But I come to you today to re-enter the standard deviation onto your personal hard drive. Because it is valuable even to those of us who are not statisticians or researchers. It’s a great tool for anyone trying to understand what is going in organizations trying to up their impact.

60-Second Data Tip #13 addressed what averages obscure. The answer was: how spread out your data points are around the average. The standard deviation tells you just how spread out they are. You might think of the average as the “standard” (the person at your high school who was average in every way). And you might think of the rest of the data points as “deviants” with some deviating from average just a bit (perhaps a kid with a nose ring who was otherwise sporty) and others deviating a lot (full-on Goth).

Here’s a more nonprofity example. If the average wage of participants in a job-training program is $19 per hour, this might obscure the fact that a few participants are earning over $30 per hour and the majority are earning below $10 per hour.

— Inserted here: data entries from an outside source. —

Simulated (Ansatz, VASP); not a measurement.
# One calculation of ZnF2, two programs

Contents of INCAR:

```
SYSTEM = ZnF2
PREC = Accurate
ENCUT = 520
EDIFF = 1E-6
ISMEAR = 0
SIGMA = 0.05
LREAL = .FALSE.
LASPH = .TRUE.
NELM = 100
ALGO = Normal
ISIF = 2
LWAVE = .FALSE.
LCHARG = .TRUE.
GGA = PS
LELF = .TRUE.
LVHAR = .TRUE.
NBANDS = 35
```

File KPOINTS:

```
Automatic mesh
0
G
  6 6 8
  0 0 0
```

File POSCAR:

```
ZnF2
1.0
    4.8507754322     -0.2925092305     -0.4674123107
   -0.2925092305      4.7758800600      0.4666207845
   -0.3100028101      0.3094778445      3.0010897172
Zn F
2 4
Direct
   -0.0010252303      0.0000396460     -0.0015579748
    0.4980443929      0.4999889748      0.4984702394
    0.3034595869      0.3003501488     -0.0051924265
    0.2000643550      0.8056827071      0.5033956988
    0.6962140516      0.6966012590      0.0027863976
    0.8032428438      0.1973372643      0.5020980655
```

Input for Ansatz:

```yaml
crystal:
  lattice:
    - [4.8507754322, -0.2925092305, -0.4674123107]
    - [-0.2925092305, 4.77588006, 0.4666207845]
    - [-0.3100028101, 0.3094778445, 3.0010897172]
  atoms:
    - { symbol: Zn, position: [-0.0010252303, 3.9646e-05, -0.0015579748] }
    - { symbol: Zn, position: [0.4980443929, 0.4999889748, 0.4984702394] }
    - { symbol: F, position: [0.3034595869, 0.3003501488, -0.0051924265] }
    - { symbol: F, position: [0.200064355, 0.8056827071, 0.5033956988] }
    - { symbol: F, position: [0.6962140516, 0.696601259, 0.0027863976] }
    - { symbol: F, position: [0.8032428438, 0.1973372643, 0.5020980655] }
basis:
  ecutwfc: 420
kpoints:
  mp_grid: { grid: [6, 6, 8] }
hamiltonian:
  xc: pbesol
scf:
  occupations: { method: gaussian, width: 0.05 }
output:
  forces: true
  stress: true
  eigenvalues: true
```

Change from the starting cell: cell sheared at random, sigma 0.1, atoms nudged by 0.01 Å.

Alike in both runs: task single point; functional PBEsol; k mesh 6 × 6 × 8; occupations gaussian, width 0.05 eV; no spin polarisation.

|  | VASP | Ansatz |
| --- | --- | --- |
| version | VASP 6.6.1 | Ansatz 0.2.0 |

A standard deviation close to 0 indicates that the data points tend to be very close to the mean. As standard deviation values climb,  data point values are farther away from the mean, on average. So a job-training program aiming for an average wage of $17 per hour among participants might want to see a pretty low standard deviation in wages to feel confident that the large majority has reached the goal.

I won’t scare you with the formula for calculating the standard deviation. You can keep that off your hard drive. Any spreadsheet program will calculate it for you. For example, for data in rows 1-350 in column A on an Excel spreadsheet, just use enter “=STDEV(A1:A350)” to get it.